Walking through the city you can often be blind to some of the things around you, but by taking a 'street art tour' you're forced to stop and look around. During the 2010 Street Dreams Festival one of the events was to be taken on a guided tour to some of Adelaide's biggest street art spots. The festival is over now, but if you head to their website you can still download your map and try a self-guided tour.
We'll take you on a virtual tour, and then you can follow the map and see the real thing. What you see here could be completely different from what you see on your walk around the city. The very nature of street art is it is always changing; there are always new things to discover and new places to find them. You don't have to strictly stick to the map, head out and explore your city. If you walk down any alleyway or side street you're likely to see something. Look at the places you never think to look, and you could be surprised at what you might find.
One of the first stops of the tour involves this block of multi-coloured blocks. At first glance they look a bit like lego blocks, but you can assume that they are representing buildings. The words seem to be almost a comment on street art, but you can't even read them all because of a new bike shed structure that blocks some of them from view.
As you continue make sure you don't miss the carpark car wall. Humorously most of the spots you'll find on your tour revolve around carparks. This is a fun installation that has been around since 2000. It is titled 'Carpark-Members Only' by Matej Andraz Vogrincic, and features 15,000 toy cars stuck to the wall of the Rosina Street carpark.
Already a lot of work that was around for the 2010 Street Dreams festival is disappearing. A large building site is taking place where a lot of pieces would have been, but if you peer through the fence you can still catch a glimpse. Walking down one alleyway you'll find an old faded Commander Keen. A few years back these were popping up all over the city, from Rundle Mall to the Freeway. They even prompted a Facebook group 'Keen Spotting' where people could report ones they had seen.

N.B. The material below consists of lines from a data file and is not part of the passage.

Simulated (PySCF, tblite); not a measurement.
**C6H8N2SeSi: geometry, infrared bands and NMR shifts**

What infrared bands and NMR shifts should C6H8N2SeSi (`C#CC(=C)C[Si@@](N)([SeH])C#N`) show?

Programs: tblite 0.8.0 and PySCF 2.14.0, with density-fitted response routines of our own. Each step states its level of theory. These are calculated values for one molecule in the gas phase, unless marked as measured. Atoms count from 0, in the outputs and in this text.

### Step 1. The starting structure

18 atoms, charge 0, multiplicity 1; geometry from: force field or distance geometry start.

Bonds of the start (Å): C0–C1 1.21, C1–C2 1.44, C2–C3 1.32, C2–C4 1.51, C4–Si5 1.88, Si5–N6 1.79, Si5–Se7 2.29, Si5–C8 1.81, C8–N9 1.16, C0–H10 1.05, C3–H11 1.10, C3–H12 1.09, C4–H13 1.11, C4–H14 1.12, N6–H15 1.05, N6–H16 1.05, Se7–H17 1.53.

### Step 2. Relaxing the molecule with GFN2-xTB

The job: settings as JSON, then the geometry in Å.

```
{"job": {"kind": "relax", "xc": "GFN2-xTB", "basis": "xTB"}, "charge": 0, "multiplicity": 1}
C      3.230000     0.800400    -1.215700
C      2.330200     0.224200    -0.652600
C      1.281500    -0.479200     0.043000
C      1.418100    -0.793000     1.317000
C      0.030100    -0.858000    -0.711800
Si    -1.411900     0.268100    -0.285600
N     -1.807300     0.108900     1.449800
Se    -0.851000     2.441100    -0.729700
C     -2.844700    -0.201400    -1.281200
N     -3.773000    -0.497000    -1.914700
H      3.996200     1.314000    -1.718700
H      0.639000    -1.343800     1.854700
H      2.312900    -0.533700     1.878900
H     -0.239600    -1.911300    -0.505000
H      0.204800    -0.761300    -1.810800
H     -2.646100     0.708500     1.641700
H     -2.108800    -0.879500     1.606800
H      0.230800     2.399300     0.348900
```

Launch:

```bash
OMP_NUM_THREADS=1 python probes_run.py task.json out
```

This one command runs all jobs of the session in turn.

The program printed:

You'll pass other carparks, other murals, and find new things. One sight that has become quite common in Adelaide is Einstein riding a bike. The person responsible for this is Peter Drew. If you head to his blog or Facebook Page you'll also get an interesting look at street art in Adelaide.
Pick a nice sunny day, hit the Adelaide streets, and just start walking. You can follow the map, but feel free to discard it, and choose your own path where you could discover even more. The best way to find great street art around Adelaide is to just open your eyes, and heading out to find some can also be a great way to discover other parts of the city that you haven't been to.